Securities and Exchange Commission (SEC) Chairman Mary Schapiro supported the proposal to remove the solicitation ban of Regulation D, exemption 506 last Wednesday Aug. 29 in Washingotn DC. “I recognize that there are very real concerns about the potential impact of lifting the ban on general solicitation,” SEC Chairman Mary Schapiro said. “While I’m prepared to bring forward today’s narrow proposal, I look forward to the continued examination of this critically important market.”
The SEC has not allowed general solicitation of private offerings since its creation in 1933. The Jumpstart Our Business Startups Act (JOBS Act), which was signed into law April 5, 2012 by President Obama, outlines that the ban on solicitation under this fundraising exemption is to be lifted. The proposal the SEC submitted, albeit late from it’s 90-day deadline expiring July 4, now has 30 days for public commenting. At that point, without major changes, it is converted into applicable law.

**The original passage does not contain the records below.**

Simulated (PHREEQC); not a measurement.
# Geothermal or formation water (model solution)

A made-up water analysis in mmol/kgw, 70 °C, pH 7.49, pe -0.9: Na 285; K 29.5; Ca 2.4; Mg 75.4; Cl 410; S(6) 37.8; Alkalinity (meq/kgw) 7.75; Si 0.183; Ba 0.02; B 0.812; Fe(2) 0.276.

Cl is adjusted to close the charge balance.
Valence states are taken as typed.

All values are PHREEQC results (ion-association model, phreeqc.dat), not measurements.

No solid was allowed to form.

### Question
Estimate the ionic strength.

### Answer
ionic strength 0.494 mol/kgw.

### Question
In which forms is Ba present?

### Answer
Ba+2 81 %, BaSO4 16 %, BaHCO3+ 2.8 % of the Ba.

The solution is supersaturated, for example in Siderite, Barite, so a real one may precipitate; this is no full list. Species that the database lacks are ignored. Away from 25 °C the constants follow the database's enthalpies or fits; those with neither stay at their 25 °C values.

As it is proposed, and while the changes are minor, they are yet gargantuan in financial media terms. Don’t be surprised if you see someone like Donald Trump being able to go on TV and offer stock for cash in his next Casino. Something that has never been allowed for a private offerings. The caveat is that the investor must be accredited. This means having $200,000 in annual salary the last two years and and an expected income of that amount for the following year. The amount is $300,000 for married couples of $1 million in net worth, excluding the couple’s personal home but including the family’s vacation home. We won’t discuss the intricacies of what this means to SEC and FINRA.